Stream clones don't compress well. And compression undermines
a point of stream clones which is to trade significant CPU
reductions by increasing size.
Building upon our introduction of metadata to communicate bundle
information back to callers of exchange.getbundlechunks(), we add
an attribute to the bundler that communicates whether the bundle is
best left uncompressed. We return this attribute as part of the bundle
metadata. And the wire protocol honors it when determining whether
to compress the wire protocol response.
The added test demonstrates that the raw result from the wire
protocol is not compressed. It also demonstrates that the server
will serve stream responses when the feature isn't enabled. We'll
address that in another commit.
The effect of this change is that server-side CPU usage for bundle2
stream clones is significantly reduced by removing zstd compression.

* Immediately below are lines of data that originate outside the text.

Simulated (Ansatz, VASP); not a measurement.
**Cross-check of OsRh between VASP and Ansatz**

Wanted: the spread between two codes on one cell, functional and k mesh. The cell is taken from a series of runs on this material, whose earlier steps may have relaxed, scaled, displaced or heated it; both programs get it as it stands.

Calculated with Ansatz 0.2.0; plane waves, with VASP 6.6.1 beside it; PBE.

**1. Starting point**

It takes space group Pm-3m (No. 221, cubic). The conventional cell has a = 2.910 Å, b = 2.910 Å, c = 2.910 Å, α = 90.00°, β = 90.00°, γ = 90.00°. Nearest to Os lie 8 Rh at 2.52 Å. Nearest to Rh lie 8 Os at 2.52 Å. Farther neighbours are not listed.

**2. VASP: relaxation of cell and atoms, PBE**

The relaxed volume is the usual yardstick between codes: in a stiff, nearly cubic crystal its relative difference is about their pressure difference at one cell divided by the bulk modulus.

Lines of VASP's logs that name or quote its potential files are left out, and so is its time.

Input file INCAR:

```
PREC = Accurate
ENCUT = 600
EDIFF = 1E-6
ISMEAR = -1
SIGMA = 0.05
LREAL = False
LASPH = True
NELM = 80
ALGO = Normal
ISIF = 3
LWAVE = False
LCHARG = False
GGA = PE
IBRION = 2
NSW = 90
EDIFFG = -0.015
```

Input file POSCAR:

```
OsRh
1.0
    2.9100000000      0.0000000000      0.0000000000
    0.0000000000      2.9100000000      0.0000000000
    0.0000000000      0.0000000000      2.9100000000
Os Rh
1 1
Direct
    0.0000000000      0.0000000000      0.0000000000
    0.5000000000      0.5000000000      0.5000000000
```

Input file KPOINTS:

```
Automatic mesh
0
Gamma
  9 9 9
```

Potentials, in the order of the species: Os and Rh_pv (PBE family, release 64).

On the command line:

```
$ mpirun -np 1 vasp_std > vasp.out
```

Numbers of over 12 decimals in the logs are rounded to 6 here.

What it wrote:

For the mozilla-unified repository:
before: 37.69 user 8.01 system
after: 27.38 user 7.34 system
Assuming things are CPU bound, that ~10s reduction would translate to
faster clones on the client. zstd can decompress at >1 GB/s. So the
overhead from decompression on the client is small in the grand scheme
of things. But if zlib compression were being used, the overhead would
be much greater.
The double-negation (preferuncompressed = False) sounds complicated. Some other parts of the code are also using uncompressed but maybe we could use prefercompressed = True here as an improvement.